But those issues aside, what about the problems students have with the campus? At the President’s Roundtable Wednesday, Nov. 28, the administration took time to answer some of the concerns raised this semester.

“This is something I wanted to have since my first year. I wanted to hear from students, and we’ve gotten tremendous feedback from students,” said TAMUK President Steven Tallant.

The first issue on the agenda was the dining hall. Students raised concerns about its cleanliness, ice machines, and food variety.

The administration is looking into possible solutions for the ice shortage, and they’ve been working with Aramark to provide more food options, including more vegetarian dishes, said Terisa Riley, Senior Vice President for Fiscal and Student Affairs.

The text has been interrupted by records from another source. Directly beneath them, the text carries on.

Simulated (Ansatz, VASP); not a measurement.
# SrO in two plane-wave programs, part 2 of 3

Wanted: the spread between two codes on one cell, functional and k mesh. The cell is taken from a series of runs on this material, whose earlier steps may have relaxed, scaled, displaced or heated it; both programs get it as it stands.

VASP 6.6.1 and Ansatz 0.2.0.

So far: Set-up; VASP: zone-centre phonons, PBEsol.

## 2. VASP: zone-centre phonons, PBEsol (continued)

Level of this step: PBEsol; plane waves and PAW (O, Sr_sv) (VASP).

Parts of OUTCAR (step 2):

The next issue brought up was Student Rating of Instruction (SRIs). Students sometimes use their SRIs to give negative reviews about professors and professors are afraid that one bad review will cost them their tenure.

Third on the list was the increase of parking prices. The administration made a decision to repair roads, expand them, and improve drainage, Riley said.

“Parking will continue to be a problem as we grow. We need to adapt and be flexible and we will be,” Tallant said.

The administration is considering the construction of a parking garage, but it will cost at least $500 per student a semester, Tallant said.

The fourth issue on the list was what the administration would do if the 135-credit proposal in the Texas legislature passed. The new law would mandate that all students who take more than 135 hours will not receive financial aid, and they may be charged out-of-state tuition.

“Students are going to have to keep track of their hours. We, as a university, are going to have to educate you, advise you, and we have to have the courses you need,” Tallant said.

The fifth issue students voiced concerns about was class size. Students feel that with the growth TAMUK has experienced, class sizes will get out of hand.

“We have about 100 classrooms. Only a few can hold up to 80 students…we are making some efforts to make classrooms a little bit bigger,” said Rex Gandy, Provost.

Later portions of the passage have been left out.